Wednesday, June 11, 2008

Work and Play

At work it feels like something ineffable, some unmeasurable yet crucial essence, is evaporating by the minute. Our boss's boss sent an e-mail about the reorg in our group.

Is it a group, really? Might be more of a department. Could be a sector, or a division. Not too sure.

It was four or five breathless paragraphs long, a stammering plea to not worry about potential consequences, not that there might be any, but just the same, don't worry. He signed off with a strange and backhanded cheer: Thanks for continuing to make our product the huge success we all know it can be!

Smiley face.

At work we play at work. We lean back and forth in our chairs, facing down the shifting screen, scrutinizing it again and again as though at any moment it may finally enter some terminal state of resolution, at which point we could swivel around and begin to live.

We leap up and play foosball. The game is the abstraction of our rage, frustration and desires. It's also a surrogate activity to indulge long-dormant athletic aspirations, reawakened by the emphatic clank of well-struck balls in the back of the table's metal throats.

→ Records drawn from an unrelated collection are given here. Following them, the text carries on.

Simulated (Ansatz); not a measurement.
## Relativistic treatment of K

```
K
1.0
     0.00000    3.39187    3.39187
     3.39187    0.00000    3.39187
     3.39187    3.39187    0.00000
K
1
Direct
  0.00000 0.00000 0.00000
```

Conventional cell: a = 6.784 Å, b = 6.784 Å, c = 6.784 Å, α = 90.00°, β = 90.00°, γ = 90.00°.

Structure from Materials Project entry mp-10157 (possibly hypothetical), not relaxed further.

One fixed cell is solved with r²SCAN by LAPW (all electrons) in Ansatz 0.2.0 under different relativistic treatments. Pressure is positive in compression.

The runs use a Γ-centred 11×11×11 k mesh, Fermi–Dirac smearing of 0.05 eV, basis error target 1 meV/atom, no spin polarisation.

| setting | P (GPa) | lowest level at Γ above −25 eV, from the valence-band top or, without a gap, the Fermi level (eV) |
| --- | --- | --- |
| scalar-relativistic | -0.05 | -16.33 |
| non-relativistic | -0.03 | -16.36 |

There's a guy Sumit, his name's pronounced Sumeet but we call him Summit, and he's the best player of all. He gathers up and controls the ball with the matter-of-fact determination of a child gathering sand to build a castle. Then a flick of the wrist and the ball is down the goal like a bullet. It provokes anguished gasps from the opposite side, and nervous laughter. But he never smiles or makes a sound.